Kerstin Rodgers is the modern London foodie, par excellence. Author of the award-winning Ms Marmite Lover food blog, she is also a famed pioneer of the capital’s supper club scene through her Underground Restaurant nights, and we are thrilled to announce that Kerstin has joined Penguin Random House. Her second cookbook – Ms Marmite Lover’s Secret Tea Party – takes a fun and very creative, yet seriously foodie approach, to the delights of afternoon tea.

We caught up with Kerstin to get an insight into her foodie world.

Which restaurant are you raving about to your friends at the moment?
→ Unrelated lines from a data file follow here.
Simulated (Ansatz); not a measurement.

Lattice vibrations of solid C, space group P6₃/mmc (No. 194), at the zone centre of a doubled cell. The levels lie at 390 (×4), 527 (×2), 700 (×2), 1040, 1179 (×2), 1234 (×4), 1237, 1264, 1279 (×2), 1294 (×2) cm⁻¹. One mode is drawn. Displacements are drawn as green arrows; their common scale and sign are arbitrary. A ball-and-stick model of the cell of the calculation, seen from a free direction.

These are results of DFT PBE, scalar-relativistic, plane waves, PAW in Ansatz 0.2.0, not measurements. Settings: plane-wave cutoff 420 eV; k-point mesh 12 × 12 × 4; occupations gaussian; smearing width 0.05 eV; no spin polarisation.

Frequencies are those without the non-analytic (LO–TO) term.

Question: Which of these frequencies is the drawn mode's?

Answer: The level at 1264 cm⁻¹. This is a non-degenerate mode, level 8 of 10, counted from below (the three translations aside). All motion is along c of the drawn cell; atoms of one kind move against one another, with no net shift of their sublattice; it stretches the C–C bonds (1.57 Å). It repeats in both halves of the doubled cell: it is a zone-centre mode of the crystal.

To be honest I haven’t been going to restaurants much of late, being stuck in book writing purdah. But I’m looking forward to chef Florence Knight’s reopening of her restaurant which will open soon. I loved the food at Polpetto that she cooked. I’d also like to try Marianne Lumb’s restaurant, a little 14 seater called Marianne, in West London. I’m always interested in what female chefs produce. 

What’s your favourite cookbook and why?

The book I have most enjoyed cooking with this year is The Smitten Kitchen Cookbook by Deb Perelman, a New York food blogger. The recipes work. You can tell she’s actually written the book and tested the recipes. It’s not just some tv tie-in. I’m also enjoying the baking book How to make bread by Emmanuel Hadjiandreou. 

Is there a food show on TV that has really impressed you? Why (or why not)?

Oh dear. I’m afraid I’m not impressed with any of the food shows on TV. I find them formulaic, predictable, conventional, manufactured, uninformative and they lack humour. I’m also personally offended that every female cook is either an ex-model or looks like one, which is unrealistic. People who cook are rarely skinny. The men aren’t, so why should women be? It’s just perpetuating the same old stereotypes about women. Where is Keith Floyd? And where is his female equivalent? Actually the cook on telly I most relate to is Mrs Patmore, on Downton Abbey. I like a nice big starched apron.

Is there an ingredient you are really enjoying cooking with at the moment?

I love sour foods like passion fruit, pomegranates, physallis, especially when combined with sweet things.

What excites you about the British food world at the moment?

The British food world is very much like the British fashion world, vulgar, full of innovation, gimmicky, trendy, experimental, exciting, street based in many ways, trickle up from the street rather than trickle down from the elite. It’s so unlike France for instance, where everything is about the classics, the technique. We imitate the American food world rather, but we always have our own gritty twist on it.